The title of Jay Bakker’s forthcoming book is Faith, Doubt, and Other Lines I’ve Crossed. Doubt is a well-worn (if not tired) subject among religious Augustine_refuting_hereticprogressives. But it’s the reference to crossing “lines” that I find ironic, mainly because erasing lines, not reinforcing them, appears closer to the postmodernist’s intentions.

You can’t cross lines that don’t exist. So blurring them becomes tactical to someone on the wrong side of the line.

However, in an interview with The Christian Post, Bakker references many such theological “lines” and, dare I say, toes them. For instance, in Jay Bakker Talks Faith, Doubt, and Where the Church Has Went Wrong, he admits:

I am definitely questioning the atonement and trying to discover how we can see it in a different way. We’ve got this image of God who needs some sort of flesh, some sort of blood, that needs some sort of vengeance to pay for sin. My experience of a loving God who’s asked me to love my enemies – this isn’t a God that demands something before you are accepted. I think Jesus died because Jesus was inclusive. God is inclusive. I think that the idea of God somehow being separated from us was more man’s idea.” (bold mine)

Bakker’s statement — “I am definitely questioning the atonement and trying to discover how we can see it in a different way” — is just a sample of his rather free-wheeling, if not reckless, regard to some essential biblical doctrines. Let me be clear: It’s the stated intention to re-imagine biblical doctrines, not the questioning of those doctrines, that can be problematic. Asking questions is part of thinking critically. There’s no biblical doctrine that we should not think critically about. It’s when we arrive at the conclusion that a certain doctrine is wrong and needs to be seen “in a different way” that we should tread lightly.

Frankly, if Bakker was “questioning” something else, I wouldn’t be writing this post and using him as an example.

“I am definitely questioning the pre-trib rapture and trying to discover how we can see it in a different way”

“I am definitely questioning infant baptism and trying to discover how we can see it in a different way”

“I am definitely questioning speaking in tongues and trying to discover how we can see it in a different way”

“I am definitely questioning whether Adam had a belly-button and trying to discover how we can see it in a different way”

Problem is, Jay Bakker is questioning something that is central to the Christian faith — the Atonement.

I’ve always loved Augustine’s maxim,

“In essentials unity, in non-essentials liberty, in all things charity.”

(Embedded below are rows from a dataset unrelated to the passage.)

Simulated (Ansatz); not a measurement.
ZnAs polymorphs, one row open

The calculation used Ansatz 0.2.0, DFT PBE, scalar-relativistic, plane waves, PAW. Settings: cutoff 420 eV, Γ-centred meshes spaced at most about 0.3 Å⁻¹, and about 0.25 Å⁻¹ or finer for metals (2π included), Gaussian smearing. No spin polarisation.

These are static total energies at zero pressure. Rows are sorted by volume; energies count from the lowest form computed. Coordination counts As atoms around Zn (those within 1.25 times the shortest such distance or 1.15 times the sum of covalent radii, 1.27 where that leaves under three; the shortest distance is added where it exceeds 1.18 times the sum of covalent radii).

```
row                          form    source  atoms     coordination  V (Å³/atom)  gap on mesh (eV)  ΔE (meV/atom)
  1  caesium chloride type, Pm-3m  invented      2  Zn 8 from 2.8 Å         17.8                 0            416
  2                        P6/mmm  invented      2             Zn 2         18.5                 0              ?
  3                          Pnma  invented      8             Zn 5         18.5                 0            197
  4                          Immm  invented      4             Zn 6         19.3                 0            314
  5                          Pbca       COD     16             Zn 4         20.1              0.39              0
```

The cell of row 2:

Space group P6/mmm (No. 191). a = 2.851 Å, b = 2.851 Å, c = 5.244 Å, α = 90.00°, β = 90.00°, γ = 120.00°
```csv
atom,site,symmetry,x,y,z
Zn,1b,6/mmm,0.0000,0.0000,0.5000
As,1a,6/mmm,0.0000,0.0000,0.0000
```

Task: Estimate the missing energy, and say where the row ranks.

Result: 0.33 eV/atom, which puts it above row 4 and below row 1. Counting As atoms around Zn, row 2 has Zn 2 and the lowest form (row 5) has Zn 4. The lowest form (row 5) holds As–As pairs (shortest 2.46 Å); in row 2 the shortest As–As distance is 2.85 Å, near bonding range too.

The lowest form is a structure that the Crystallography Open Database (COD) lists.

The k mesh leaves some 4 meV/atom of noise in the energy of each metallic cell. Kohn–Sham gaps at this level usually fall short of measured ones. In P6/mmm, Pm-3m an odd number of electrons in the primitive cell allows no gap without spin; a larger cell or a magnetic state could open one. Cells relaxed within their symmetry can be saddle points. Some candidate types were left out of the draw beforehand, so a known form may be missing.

It’s helpful, I think, to view Bible doctrines in terms of “essentials” and “non-essentials.” Libraries have been devoted to discussing Christian doctrine. But what doctrines are “essential” — essential to salvation, essential to being a Christian? Credo House does a good job categorizing Essentials and Non-Essentials. The author isolates five beliefs that many consider…

Essential For Salvation:

  • Belief in God (there is no such thing as an atheistic Christian)
  • Belief in Christ’s deity and humanity (1 John 4:2-3; Rom. 10:9)
  • Belief that you are a sinner in need of God’s mercy (1 John 1:10)
  • Belief that Christ died on the cross and rose bodily from the grave for our sins (1 Cor 15:3-4)
  • Belief that faith in Christ is necessary (John 3:16)

Notice that the Atonement — that Christ died on the cross and rose bodily from the grave for our sins — is considered an essential. Nevertheless, this is the doctrine that Jay Bakker is “definitely questioning.”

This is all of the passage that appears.